For us Westerners, to be reasonable is precisely to understand and accept the fact of pluralism, the fact of irreconcilable moral conflict.

From a liberal perspective, the core objective of political association became then the protection of individual liberty, which means that political discourse needed to abstain from favoring any particular moral or religious view — hence the overriding insistence on state neutrality in regards to moral debates. Coercing everyone into a unified moral outcome became impossible, as the point of departure is the presumption of our autonomy — our inalienable right to autonomously elect our worldview. Liberalism’s stroke of genius was to take moral and religious diversity precisely as the normal outcome of letting individuals exercise their autonomy. Suddenly, the fact that we disagree about moral beliefs — the fact of pluralism — ceased to be viewed as a corrosive phenomenon that needed to be resisted in the name of a single moral and religious worldview. Instead, pluralism became the mark of freedom, the manifestation of our liberty in action. The philosophical capitulation on moral conflict that I explained earlier suddenly became a virtue rather than a problem. Under a liberal system, refraining from trumpeting our morality to others is the ultimate mark of reasonableness. For us Westerners, to be reasonable is precisely to understand and accept the fact of pluralism, the fact of irreconcilable moral conflict.

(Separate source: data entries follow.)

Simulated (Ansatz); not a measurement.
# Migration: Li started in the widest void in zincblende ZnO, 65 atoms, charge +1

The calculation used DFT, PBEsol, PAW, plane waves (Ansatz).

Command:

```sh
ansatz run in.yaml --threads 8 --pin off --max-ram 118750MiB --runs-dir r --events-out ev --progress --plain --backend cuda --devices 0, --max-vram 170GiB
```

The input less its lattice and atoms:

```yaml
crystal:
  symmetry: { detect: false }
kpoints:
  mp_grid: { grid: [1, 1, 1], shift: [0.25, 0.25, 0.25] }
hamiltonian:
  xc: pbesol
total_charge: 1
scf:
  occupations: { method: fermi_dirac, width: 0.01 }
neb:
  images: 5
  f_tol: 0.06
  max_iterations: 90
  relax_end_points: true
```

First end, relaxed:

Liberalism and the Rise of Fundamentalism

If we take moral autonomy and irresolvable pluralism as given, is there anything we can do against those that lever their autonomy to pursue a fundamental agenda? In a society that has grown to embrace pluralism and equates moral conflict with unreasonable squabbling, is there anything we can do to stop fundamentalism? Liberalism rightly highlights that to conceive of others as free and equal requires us to respect their moral jurisdiction and to refrain from demanding that they endorse beliefs that they do not have reasons to support — even when their beliefs seem repugnant to us. Full autonomy in our choice of moral outcomes is constitutive of what it means to be free and liberalism is correct in mobilizing to protect it. But here is where the paradox of liberalism comes into focus: wouldn’t it then be tantamount to coercion to impose our moral outcome on fundamentalists? After all, if fundamentalists have their own reasons to support certain beliefs, isn’t it a violation of their autonomy to force them out of them? And more worrisome even, isn’t it a violation of state neutrality to turn these moral discussions into public affairs, with the state siding with a particular view? And finally, even if we were to put these considerations aside and engage in moral debate, wouldn’t it be pointless as we take moral conflict to be irresolvable to begin with?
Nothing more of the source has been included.